Earthstars and Peacocks.
The belt of trees between the down and the arable field is protected from both the hedgecutter and spray drift by a wide, conservation strip. The grass is long and pale, full of spiders, beetles, bugs, moths, butterfly eggs, mice and voles and – as I walk its length – about a dozen brown hares, their fur soaked with dew. The belt is a thin wood – or a wide hedgerow, whichever way you look at it – and full of fruit. There are sloes, hips and haws, the dripping rubies of guelder rose, dogberries like small blackcurrants, wild privet berries and crab apples. Black buckthorn berries cluster like tiny bunches of grapes along the branches. A field maple is thickly encrusted with lichen the exact same butter-sunshine colour its leaves have turned. Only a closer inspection reveals that both are giving it this vivid colour.
In the scrub on the down, gorse, wild privet and box create warm, waterproof hollows and dens for all sorts of wildlife. A muntjac bombs away, a fox burns away, looking back at me between narrow shoulder blades. Its brush, a little thin at the base, seems to linger while the animal has already gone – the white tip following on like a cigarette in the dark as the fiery chestnut stole is snatched away like a jealous afterthought, as if I were after it. A peacock emerges then, from the cover of this wild, remote place. I am not as surprised as I might be. A small population survives here after being dumped, years ago.
It walks in self-conscious grace, with a slightly embarrassed air in these wild surroundings, its magnificent, though slightly battered tail trailing behind like a rich, torn, paisley gown slung over a shoulder. I feel I’ve interrupted the morning after last night’s ball.
Further along, I slip on the leaf-covered roots of a beech on the steep wooded down and land on my hands and knees. My thighs and wrists ring from the latent sting of old nettles. For a moment, I crawl because it is easier and, looking down, come face to face with seven earthstars.
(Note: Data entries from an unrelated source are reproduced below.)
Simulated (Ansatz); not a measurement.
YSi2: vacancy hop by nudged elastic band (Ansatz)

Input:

A rareish find, these fungi look like cups and saucers. The first layer opens and peels back like a wooden flower revealing a central globe. The pouting sphere puffs a smoke of dry, powdery spores when flicked: dead stars, burnt-out comets, still smoking from the fall. Yet some of the outer ‘petals’ have curled back in their second stage, raising the earthstar up on its own platform, in a gymnastic ‘bridge’ above the leaf litter. Very much alive, they look crab-like, as if they’d been sidling up the hill, and only froze when I found them.
When the night comes, it is clear and cold at last. More redwing, fieldfare, golden plover and woodcock come in from the north, calling down and reorienting my compass. Even past Bonfire Night, there are peacock-bright fireworks, rockets and comets on the hill and laughter. And just along from the car park, into the true darkness, all manner of wilder wonders and mysteries.